Finally … most plugins haven’t been updated to officially support FF3 yet. Tragically, it seems many plugins *don’t need updating*, it’s just that FF3’s overly-protective “won’t alllow you to install a plugin unless the author manually updates the source code to SPECIFICALLY state they’ve tested it with FF3” means that you can’t use many of them *even though they are perfectly fine*. This is especially the case with the large number of plugins that are no longer actively maintained because they “just work” and don’t *need* any maintenance or new versions.

This aspect of plugins is very difficult in general, for all software apps, so I understand FF team’s decision here. It’s just a pity there wasn’t a smoother path found. I was particularly narked though that I’ve seen a couple of plugins that work with FF3 beta, but NOT with FF3 RC1 (the new version launched today). Surely that’s a mistake?

6 replies on “Firefox 3 hits RC1 – stupid design decisions”

Why would you ever want to open a new Firefox browser? Why not just open a new tab? (Ctrl-T) Surely they haven’t taken away the ability to open a new tab to a blank page as well?

Open new tab to blank tab is *not working either* right now.

Maybe this is, in fact, just a bug that got introduced in the RC1 build?

Of course, firefox still has the old “special phrase that means BLANK WINDOW” that (if you know about it) you can use to make it do blank windows (and blank tabs, if you install a plugin to add the ability to set the default new tab).

Just put “about:blank” in the address bar (no http:// or anything).

@eyrie0: I typically have 20-30 browser windows open at once, with an average of 5-15 tabs open in each. Doing Ctrl-T to open a new tab in a random window that is probably nothing to do with whatever I’m opening the tab for is going to be confusing and unhelpful: I wont be able to find that tab later (I’ll have to check EVERY one of 200 odd tabs to find it), and when I’m in that window next time and working with the tabs that are there, I’ll be confused as to what that random one is doing there.
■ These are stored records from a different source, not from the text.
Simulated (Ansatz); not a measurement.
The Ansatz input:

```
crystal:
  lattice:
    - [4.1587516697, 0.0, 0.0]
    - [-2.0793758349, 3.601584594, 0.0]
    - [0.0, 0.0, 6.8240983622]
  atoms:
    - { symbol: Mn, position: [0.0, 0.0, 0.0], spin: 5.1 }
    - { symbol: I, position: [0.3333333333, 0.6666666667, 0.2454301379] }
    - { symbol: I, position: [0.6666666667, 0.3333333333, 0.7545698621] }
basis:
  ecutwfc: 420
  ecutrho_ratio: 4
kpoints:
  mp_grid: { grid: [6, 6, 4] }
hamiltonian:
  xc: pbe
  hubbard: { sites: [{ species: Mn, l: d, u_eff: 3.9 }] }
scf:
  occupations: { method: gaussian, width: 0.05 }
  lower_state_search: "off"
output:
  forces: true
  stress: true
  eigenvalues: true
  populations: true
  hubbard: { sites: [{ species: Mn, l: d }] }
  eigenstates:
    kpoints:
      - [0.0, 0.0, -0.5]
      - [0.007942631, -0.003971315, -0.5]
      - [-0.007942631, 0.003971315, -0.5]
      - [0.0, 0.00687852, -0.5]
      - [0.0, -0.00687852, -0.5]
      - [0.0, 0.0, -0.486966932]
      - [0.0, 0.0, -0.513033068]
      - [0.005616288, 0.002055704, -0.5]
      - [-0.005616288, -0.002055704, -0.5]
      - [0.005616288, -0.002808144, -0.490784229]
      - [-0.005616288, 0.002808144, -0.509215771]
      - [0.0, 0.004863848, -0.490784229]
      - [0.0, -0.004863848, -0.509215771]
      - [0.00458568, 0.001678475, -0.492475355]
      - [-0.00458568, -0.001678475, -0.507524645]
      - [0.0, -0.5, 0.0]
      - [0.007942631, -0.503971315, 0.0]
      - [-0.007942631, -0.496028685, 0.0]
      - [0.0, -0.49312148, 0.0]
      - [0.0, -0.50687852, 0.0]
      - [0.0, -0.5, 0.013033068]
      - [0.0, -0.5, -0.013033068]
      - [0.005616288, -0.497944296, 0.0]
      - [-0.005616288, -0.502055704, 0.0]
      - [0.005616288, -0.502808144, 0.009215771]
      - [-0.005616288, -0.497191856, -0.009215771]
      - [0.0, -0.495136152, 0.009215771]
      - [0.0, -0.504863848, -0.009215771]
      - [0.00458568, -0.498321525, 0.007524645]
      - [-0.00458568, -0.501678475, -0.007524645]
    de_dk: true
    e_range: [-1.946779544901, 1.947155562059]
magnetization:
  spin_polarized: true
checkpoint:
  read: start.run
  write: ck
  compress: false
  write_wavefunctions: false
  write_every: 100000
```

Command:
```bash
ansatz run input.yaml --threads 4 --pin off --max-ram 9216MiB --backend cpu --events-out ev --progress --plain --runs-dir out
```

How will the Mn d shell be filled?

This is the beauty (and the main purpose, surely?) of tabs: they let you organize working-sets of web-pages together with each other. There’s even some plugins that have been around since Firefox 1 which let you more easliy “save” a set of tabs + windows that you can reload quickly in future, so that you can use them literally as working sets. Of course, FF also lets you bookmark sets of tabs, that provides a more basic form of this too.